After 13 games, the top three are separated by just two points. Could we be set for the first genuine three-way title battle the Premier League has seen in years?


Over the last six seasons, it is only really thanks to Liverpool and Arsenal that we have had any excitement at all at the top of the Premier League.

Manchester City have been almost totally dominant. They have unrivalled resources and nobody else has been able to compete for a sustained period of time.

There have been pretenders, and a fair few of them. Tottenham have been “in the title race” for about five minutes in every other season; Chelsea led the league at this stage a couple of years ago; Manchester United were top at the midway point in 2020-21. But none of them mounted anything like a proper challenge to City.

Last season, Arsenal made things interesting for a decent stretch but City’s rise to the top always felt pretty inevitable, and in the end, they won the league fairly comfortably considering Arsenal had been top until the final couple of months of the campaign.

Only Liverpool have disrupted City’s run of consecutive title wins, and them doing so in 2019-20 required an almost unprecedented level of consistency at the top of the league. A year earlier they failed to win the title with a colossal 97 points, simply because City played close to the perfect season. That is the standard City have set.

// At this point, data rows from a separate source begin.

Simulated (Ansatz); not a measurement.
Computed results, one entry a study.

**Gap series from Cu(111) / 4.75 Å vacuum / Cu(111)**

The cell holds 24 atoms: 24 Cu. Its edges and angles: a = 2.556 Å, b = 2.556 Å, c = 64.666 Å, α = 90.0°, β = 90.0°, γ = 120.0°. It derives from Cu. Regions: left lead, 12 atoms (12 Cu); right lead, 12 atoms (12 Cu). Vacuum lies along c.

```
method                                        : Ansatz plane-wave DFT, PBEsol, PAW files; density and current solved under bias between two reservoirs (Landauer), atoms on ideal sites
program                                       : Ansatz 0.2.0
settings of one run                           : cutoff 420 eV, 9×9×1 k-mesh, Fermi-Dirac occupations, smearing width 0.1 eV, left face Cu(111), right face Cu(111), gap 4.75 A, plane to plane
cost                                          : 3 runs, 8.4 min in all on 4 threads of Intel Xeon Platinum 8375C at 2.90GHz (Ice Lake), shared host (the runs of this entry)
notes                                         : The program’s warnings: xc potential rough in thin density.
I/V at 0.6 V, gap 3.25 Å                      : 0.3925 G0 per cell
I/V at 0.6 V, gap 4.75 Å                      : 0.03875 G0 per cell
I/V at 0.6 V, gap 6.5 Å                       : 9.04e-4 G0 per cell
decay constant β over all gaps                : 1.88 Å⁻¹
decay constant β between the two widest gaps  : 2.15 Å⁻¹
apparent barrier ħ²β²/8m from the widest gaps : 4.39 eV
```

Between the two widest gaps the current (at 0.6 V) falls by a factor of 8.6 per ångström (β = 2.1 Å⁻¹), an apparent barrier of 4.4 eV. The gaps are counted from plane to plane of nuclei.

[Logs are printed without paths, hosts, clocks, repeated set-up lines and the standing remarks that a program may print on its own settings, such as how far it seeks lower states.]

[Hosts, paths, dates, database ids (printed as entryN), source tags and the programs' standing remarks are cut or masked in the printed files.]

And even when Liverpool ran City close, it was only Liverpool competing. Then, when Arsenal gave it a good go last season, it was only them in contention. To compete with City these days, a team has to be so good that it separates them – and City – from the rest of the pack.

But the way this season is shaping up, maybe, just maybe, it’s going to be different. For the first time in a long time, it looks like we could have a genuine three-way title battle. And, at the time of writing, Aston Villa are still very much in the mix, while Tottenham, Manchester United and Newcastle are all gearing up to make the battle for Champions League qualification very interesting.

At the top of the table, just one point separates first and second at the 13-game mark, something that has happened nine times before in the Premier League era. However, on only five of those occasions have first and third been separated by as little as two points, and only once before in Premier League history have first and fourth been separated by as little as two points, as Arsenal and Aston Villa are right now. This is as tight as the top of the Premier League table has ever been at this stage.

Points gap first to fourth Premier League by season

In the current era of Manchester City dominance, the top four have been separated by at least seven points at this stage in all but one season, and the top three have been at least four points apart, and sometimes as many as 11.

Going further back, the only other time in the Premier League era we have ever seen the top four as bunched at the top at this stage of a season as they are right now was 2015-16 – the year Leicester City won the title against all odds.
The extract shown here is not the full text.